One of my favorite childhood memories is riding my shiny silvery-green bicycle (hand-me-down, as my older sister got the coveted red BMX bike) around our subdivision with my sister and cousins. We spent many a day outdoors: racing our bikes, making mud pies, playing Chinese garter. Learning how to balance while riding a bike without training wheels was the simplest and purest form of joy and freedom.

Nowadays, the streets in the cities are ruled by cars, buses, jeepneys, and tricycles. Kids rarely play in the streets; aside from the dangers of being hit by automobiles, there is the lure of the computer, the iPad, and the PSP2.

What happens though, when people take to the streets and take the streets back from automobiles?

Last September 30, I found myself in Caruncho Avenue in Pasig City, walking leisurely in the middle of the road, amongst other pedestrians and people, kids, students, families on all forms of bikes: two-wheeled, three-wheeled, mountain, folding, rented or owned. Caruncho Avenue was

the place to be for Pasiguenos that early Sunday morning: it was the 2nd street in Pasig City to be declared as Carless or Car-free every Sunday.

Carfree_2

A Car-Free Day is an organized event in which cities close off major streets or avenues to all forms of motorized transport to encourage citizens to get together and walk, jog, run, bike, skateboard, rollerblade, play and relax in the streets. The benefits are multi-fold: aside from the reduction of traffic, reduction of air pollutants which harm the health and carbon emissions which contribute to climate change, a Car-Free Day encourages people to get out, unplug, and nurture the sense of community that seems to be getting rarer nowadays. Car-Free Day advocates also hope that such events would lead people to realize the value sharing of road space and public transport and be wiser in the choices they make in getting from one place to another.

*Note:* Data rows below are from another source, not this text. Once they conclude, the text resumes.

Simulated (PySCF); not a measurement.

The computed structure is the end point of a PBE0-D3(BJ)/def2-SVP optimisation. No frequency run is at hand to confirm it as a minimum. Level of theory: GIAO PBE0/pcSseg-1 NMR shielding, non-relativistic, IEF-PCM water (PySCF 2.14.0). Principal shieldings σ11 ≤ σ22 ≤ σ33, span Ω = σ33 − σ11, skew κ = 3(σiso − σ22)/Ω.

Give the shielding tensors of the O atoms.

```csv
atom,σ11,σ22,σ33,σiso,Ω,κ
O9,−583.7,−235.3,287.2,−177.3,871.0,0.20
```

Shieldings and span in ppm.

Cities around the world have been celebrating Car-Free Days for more than a decade now; while it remains to be a fairly new concept in the country. Pasig City pioneered the activity in the country, starting with F. Ortigas Jr. Road, and now in Caruncho Avenue. Soon, a similar initiative will be launched in Makati City, in celebration of Clean Air Month in November 2012. Watch out for further announcements!

Back in Caruncho Avenue, the mood was festive. Booths lined the street, selling food, eco-friendly products, souvenirs, and reusable bags. For those without bikes, a bike rental booth ensured more than enough bikes on hand. The team from Inclusive

 

Mobility

was also present to showcase outstanding mobility projects from around the country (one

of which was the eJeepney!). Experts and enthusiasts from different sustainable transport and mobility organizations met, chatted, and exchanged notes and cycling stories; and everyone left Car-Free Day with the hope that more cities around the Philippines would follow suit..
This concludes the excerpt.